Netflix made a splash when it debuted Black Mirror: Bandersnatch in December, a “choose your own adventure”-style movie that put viewers in charge of their cinematic destiny. It has since invested in even more interactive programming, including a live-action show featuring survivalist Bear Grylls. But researchers at the Indian Institute of Technology, Madras have found that whether you’re warping a dystopian future, adventuring in the Minecraft universe, or staring down a boa constrictor, your data may not be as secure as you think.
Netflix took the big, difficult, commendable step of encrypting all of its video streams in 2016 to better protect user privacy. That layer of security makes it much more difficult for a “man in the middle” between Netflix’s servers and a user’s browser to track what customers watch. In practice, though, the researchers say that they can analyze Netflix’s encrypted interactive video traffic to find clues about what users are watching, and which choices they’ve made in their movie journeys.

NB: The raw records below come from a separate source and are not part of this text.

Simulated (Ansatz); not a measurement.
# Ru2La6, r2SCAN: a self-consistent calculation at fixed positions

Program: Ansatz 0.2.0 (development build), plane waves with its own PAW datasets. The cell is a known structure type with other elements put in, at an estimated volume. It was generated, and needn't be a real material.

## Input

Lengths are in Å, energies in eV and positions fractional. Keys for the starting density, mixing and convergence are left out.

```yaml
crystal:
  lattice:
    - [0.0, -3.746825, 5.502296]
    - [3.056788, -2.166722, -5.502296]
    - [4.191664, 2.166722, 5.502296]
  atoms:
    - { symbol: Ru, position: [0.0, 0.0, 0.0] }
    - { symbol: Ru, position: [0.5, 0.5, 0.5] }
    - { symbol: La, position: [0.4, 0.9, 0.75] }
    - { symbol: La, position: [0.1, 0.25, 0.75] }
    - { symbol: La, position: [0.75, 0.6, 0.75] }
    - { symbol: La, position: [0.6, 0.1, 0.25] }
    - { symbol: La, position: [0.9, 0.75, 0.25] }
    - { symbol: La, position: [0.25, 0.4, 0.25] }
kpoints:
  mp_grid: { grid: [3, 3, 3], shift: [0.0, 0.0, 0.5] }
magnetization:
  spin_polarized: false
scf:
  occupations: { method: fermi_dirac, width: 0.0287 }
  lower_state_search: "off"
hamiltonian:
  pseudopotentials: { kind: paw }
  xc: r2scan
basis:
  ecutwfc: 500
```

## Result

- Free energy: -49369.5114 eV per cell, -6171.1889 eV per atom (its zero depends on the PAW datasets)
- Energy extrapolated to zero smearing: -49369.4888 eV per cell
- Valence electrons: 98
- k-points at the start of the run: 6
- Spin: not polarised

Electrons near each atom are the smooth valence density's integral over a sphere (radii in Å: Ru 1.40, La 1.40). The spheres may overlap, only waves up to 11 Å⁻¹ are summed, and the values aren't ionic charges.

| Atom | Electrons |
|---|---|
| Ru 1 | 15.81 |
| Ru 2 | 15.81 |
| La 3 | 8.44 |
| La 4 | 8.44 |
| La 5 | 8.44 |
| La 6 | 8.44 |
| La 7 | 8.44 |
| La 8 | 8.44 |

“I work on analysis of encrypted network traffic, and when we stumbled upon this Netflix movie Bandersnatch it was something very new,” says Gargi Mitra, a PhD student at IIT Madras. “But when I was looking at the choice-making interactions it turned out that they are similar to other kinds of interactions in web applications and web sites I study. So I tried out some of my techniques and we were able to determine which options the viewer chooses.”
“Encryption may hide content, but it does not hide traffic patterns, and traffic analysis can reveal important secrets.”
Vitaly Shmatikov, Cornell Tech
Though Netflix added HTTPS in 2016, numerous studies have found that a man in the middle with access to encrypted video data can use attributes of the stream, particularly the size of the data files Netflix sends users, to figure out what people are watching. Past research has shown that even if an attacker doesn’t have access to network traffic, they can still use malicious web scripts to get the information, and “fingerprint” the videos Netflix users are watching.
The IIT researchers can go even deeper to monitor interactive choices. They found that at each decision branch Netflix considers one of the options the “default,” or more likely choice, and the other to be a backup. The service stages the default video so it’s ready to play and then sends a packet that contains a notation file, known as a JSON file, that contains information about the viewer’s choice. The researchers found that they could use characteristics of the pre-queued stream, the size of the JSON file, and a file header used by the encryption protocol—known as the SSL record length—to determine which choice the user made at each step.
In an analysis of choice data from 100 viewers, the researchers determined the decisions correctly 96 percent of the time.
Netflix says that such an attack would be difficult to carry out in practice, because it requires access to network traffic for analysis. The company also points out that it’s much more difficult to identify and contextualize video stream data out in the open internet versus in a controlled research scenario.
The IIT Madras researchers point out, though, that it is feasible for attackers to trick users into connecting to rogue routers or access points. And even if you’re not worried about that, your internet provider and VPNs inherently sit in this position. They may be interested in tracking what web users are watching and choosing on streaming services, because it can help them sell ads or monetize their own offerings.
Whether you voted to make Bear Grylls eat a bug is not especially sensitive personal data. But the findings fit into larger concerns about minimizing and safeguarding data generated by interactive media and streaming services more broadly. In February, University College London researcher Michael Veale discovered through a GDPR request that Netflix retained records on user Bandersnatch choices. IIT’s Mitra points out that while this type of information may seem minor, it may include some decisions that people could want to keep private, such as whether characters will consume illegal drugs.
“This research confirms an important lesson that has been demonstrated time and again,” says Vitaly Shmatikov, a data privacy and network security researcher at Cornell Tech, who worked on a 2017 study about identifying Netflix users’ browsing traffic. “Encryption may hide content, but it does not hide traffic patterns, and traffic analysis can reveal important secrets without breaking encryption. As video systems become more adaptive and interactive, traffic analysis will reveal more information about users’ private choices.” Shmatikov was not involved in the IIT research.
The IIT Madras researchers say that they submitted their findings to Netflix’s bug bounty program, and the company acknowledged their validity. The submission was rejected for being “out of scope,” though, because the data leak partly stems from the encryption protocol, which Netflix does not control. The researchers say that Netflix could mitigate the data exposure by changing how it compresses the JSON files, making them harder to distinguish and analyze in the encrypted stream. But the researchers also note that other types of analysis attacks may exist that would defeat even that added protection.
Web encryption is vital to security and privacy online, but the group’s findings are a reminder that the web community needs to develop better ways of masking encrypted streams so they aren’t inadvertently leaking some information—and revealing your late-night Netflix habits in the process.